Münster is another neat small city in the path taking us back to the Nederlands. The name comes from the Latin monasterium, a clue to it’s origins. Like the others it has quite a long history. It was in 793 that missionaries were sent by Charlemage to convert the people in the area. A monk named Ludger, called the Apostle of Saxony, founded a school during this period, which helped establish the city as an important center, as did its location on a ford and crossroad.
Anabaptists took power in 1534. Private property was abolished, all books aside from the Bible were burned. They called the city “New Jerusalem.” Its leader John of Leiden believed he would conquer the world and eliminate evil as preparation for the Second Coming. This unusual situation lasted about a year. The Anabaptists were tortured and killed. The corpses were placed in metal baskets. The baskets are still be suspended from St Lambert Church.
The University of Münster was established in 1780. It is now a major university with 40,000 students and curriculua in all the major fields. The city has major research facilities.
The Bishop of Münster, Cardinal Clemens August Graf von Galen, was a prominent critics of the Nazis. As a result Hitler placed many troops in the city. Five large barrack complexes remain.
The current Cathedral in Münster dates from 1265. The first church on the site was built in the 9th century and a second in the 10th or 11th, demolished to build the current structure. It was badly damaged in WWII. It was not restored to its state before the war. The rose window has been vastly simplified, for instance.

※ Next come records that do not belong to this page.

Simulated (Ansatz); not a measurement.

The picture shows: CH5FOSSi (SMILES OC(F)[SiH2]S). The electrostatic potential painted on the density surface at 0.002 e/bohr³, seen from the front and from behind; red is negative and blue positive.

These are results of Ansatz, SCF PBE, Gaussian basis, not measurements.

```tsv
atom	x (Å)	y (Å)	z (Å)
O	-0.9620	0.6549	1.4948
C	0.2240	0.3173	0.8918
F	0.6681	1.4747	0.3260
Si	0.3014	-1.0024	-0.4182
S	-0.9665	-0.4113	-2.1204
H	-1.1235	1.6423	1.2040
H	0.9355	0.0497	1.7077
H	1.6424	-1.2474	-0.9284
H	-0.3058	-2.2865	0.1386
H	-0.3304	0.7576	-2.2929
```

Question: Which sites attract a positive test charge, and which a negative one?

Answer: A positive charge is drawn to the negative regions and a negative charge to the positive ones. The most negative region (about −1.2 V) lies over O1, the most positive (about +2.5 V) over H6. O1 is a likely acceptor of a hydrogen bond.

The city has a lively atmosphere. There are lots of shops and eateries. It is notable for its quality of life with its many parks and pedestrian zones. There is good transport, lots of bike lanes and in normal years there is much to do.
There is a Picasso Museum and several others. I’d say this city and the areas close by are worth a longer visit. I think I could find enough to see and do there to stay for a few weeks or maybe a month.